The basis of trickle-down economics is a collection of unproven, fanciful myths that play well to uncritical media. Myth #1 is that the business class deserves those big breaks in order to keep opportunities trickling down. Myth #2: top-loading the profits keeps the American Dream alive, even as the disparity between the high rollers and a growing underclass widens. Myth #3, biggest of them all, is that we need those business advantages because some of us plan on winning the lottery some day in the form of founding the next Apple Computer. This is known as "when our ship comes in."

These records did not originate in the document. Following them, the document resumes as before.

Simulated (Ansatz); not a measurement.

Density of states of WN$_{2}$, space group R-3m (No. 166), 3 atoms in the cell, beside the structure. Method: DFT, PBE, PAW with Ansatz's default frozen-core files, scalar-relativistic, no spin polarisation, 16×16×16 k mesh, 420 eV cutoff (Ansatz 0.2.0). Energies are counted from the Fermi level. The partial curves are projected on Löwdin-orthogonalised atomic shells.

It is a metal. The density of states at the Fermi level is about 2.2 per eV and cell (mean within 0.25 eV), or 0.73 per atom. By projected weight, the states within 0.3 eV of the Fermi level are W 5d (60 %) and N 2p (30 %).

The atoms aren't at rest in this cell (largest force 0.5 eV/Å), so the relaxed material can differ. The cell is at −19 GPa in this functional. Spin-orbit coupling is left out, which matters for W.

At a time when one in every seven Americans lives in poverty and a fourth of our families are identified as "near poor," the notion that we must keep the rich swimming in dough lest they refuse to throw us a crumb from time to time is ludicrous. Statistics show that the trickle-down nonsense promoted by St. Ronnie the Reagan really IS the elusive 'voodoo economics,' named by Poppy Bush. In fact, very little trickles back down the pyramid because the rich traditionally keep their money, favored by laws that give them latitude to tuck it into some convenient tax shelter.

For the rest of us, trouble starts when the paycheck stops. Foreclosures are up 25 percent from last year, and over a million homes are expected to be lost in 2010, joining more than two million gone to the banks since 2007. With unemployment at about ten percent -- chronic unemployment near twenty percent -- workers over 50 are looking at flat-lined job opportunities, and the chronically jobless have simply given up seeking work.

So who thinks this is a good time to move the Social Security retirement age up to 70, cut back food stamp funding, and borrow $700 billion to preserve the Bush tax cuts for families earning over a quarter million bucks? You know who, don't you? All of the Republicans and a handful of Blue Dog Democrats with right wing constituents. And why? Because big money continues to buy big loyalty. Meanwhile, bank profits have returned to pre-crisis levels, CEOs are again pulling in obscene salaries and bonuses, and Wall Street is humming along. Calling the recession a thing of the past, bankers are back on their game, slightly wary of the press and angry at the president but confidently taking up their old habits. According to Simon Johnson, an MIT economist I trust, "the overall culture remains the same" on Wall Street.

The culture. There it is. The bankers, the corporate players and all those who are invested heavily in the old system refuse to acknowledge that there must be changes to reform the growing disparity between the cultural levels of our citizens. Their lifestyle, they insist, is untouchable, protected by multiple layers of money and power jammed between us and them. "The American way of life is non-negotiable," George H. W. Bush famously said, regarding our oil dependency. In wealthy America, class rules based on financial differences trump all else. I doubt if these people understand how volatile their arrogance may eventually prove to be.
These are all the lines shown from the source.